Friday, July 08, 2005

What he said

In the excellent words of the Guardian:

Responding to the bombings "also involves trying to understand why people are drawn to commit such infamous and evil deeds, not merely tightening security to prevent them from happening again. And it means sticking resolutely to all the values that make an open society so worth living in, including tolerance and civil liberty."

Tariq Ali spells it out:

"The principal cause of this violence is the violence being inflicted on the people of the Muslim world. And unless this is recognised, the horrors will continue."

And Robin Cook* offers an alternative:

"The danger now is that the west's current response to the terrorist threat compounds that original error. So long as the struggle against terrorism is conceived as a war that can be won by military means, it is doomed to fail. The more the west emphasises confrontation, the more it silences moderate voices in the Muslim world who want to speak up for cooperation. Success will only come from isolating the terrorists and denying them support, funds and recruits, which means focusing more on our common ground with the Muslim world than on what divides us."

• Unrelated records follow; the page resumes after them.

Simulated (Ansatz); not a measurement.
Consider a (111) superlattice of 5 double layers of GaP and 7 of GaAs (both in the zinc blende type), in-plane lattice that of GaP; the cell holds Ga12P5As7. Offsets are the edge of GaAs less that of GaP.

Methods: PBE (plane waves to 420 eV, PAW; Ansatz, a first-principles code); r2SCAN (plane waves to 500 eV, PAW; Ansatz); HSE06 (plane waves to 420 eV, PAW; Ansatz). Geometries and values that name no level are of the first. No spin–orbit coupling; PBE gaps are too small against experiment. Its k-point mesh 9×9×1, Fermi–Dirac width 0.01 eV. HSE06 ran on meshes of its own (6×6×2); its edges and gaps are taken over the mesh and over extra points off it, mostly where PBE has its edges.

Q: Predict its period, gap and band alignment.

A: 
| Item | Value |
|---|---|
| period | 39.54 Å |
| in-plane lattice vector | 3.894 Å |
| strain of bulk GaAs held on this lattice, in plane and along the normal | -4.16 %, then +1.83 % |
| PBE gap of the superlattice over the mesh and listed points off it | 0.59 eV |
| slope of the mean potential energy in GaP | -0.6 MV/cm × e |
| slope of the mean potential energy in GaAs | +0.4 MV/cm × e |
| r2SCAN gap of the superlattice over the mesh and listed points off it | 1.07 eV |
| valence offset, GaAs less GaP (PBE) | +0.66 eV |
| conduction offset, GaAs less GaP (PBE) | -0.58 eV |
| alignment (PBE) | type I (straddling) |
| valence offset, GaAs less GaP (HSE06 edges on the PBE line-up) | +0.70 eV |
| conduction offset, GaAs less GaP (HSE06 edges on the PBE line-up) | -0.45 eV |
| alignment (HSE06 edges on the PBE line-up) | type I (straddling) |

My greatest fear is that the Bush agenda will win - that 7 July 2005 will be held up, along with the far greater atrocities of September 11, as a flag to rally support for ongoing aggression. Dudes, it's not working. Start over.

_____
* Note for Yanks** - not the thriller writer, but an MP and former Foreign Secretary, who has always opposed the war in Iraq.
** Yes, Jam, you too. Give me a handy patronising nickname that includes Southerners as well as North, and I'll consider switching, but till then...

2 comments:

Bill C said...

An assignment? I like assignments!
Hmm. Nope, nothing comes to mind. Fortunately I'm more mongrel than Southern: born in California, raised in Illinois, currently contributing to Florida humidity through copious donations of perspiration.

Yank will do (i.e. I *feel* patronized, do I look patronized?), but I'll keep pondering.

Bill C said...

I just noticed my parenthetical includes an instance of transatlantic divergence. Cool!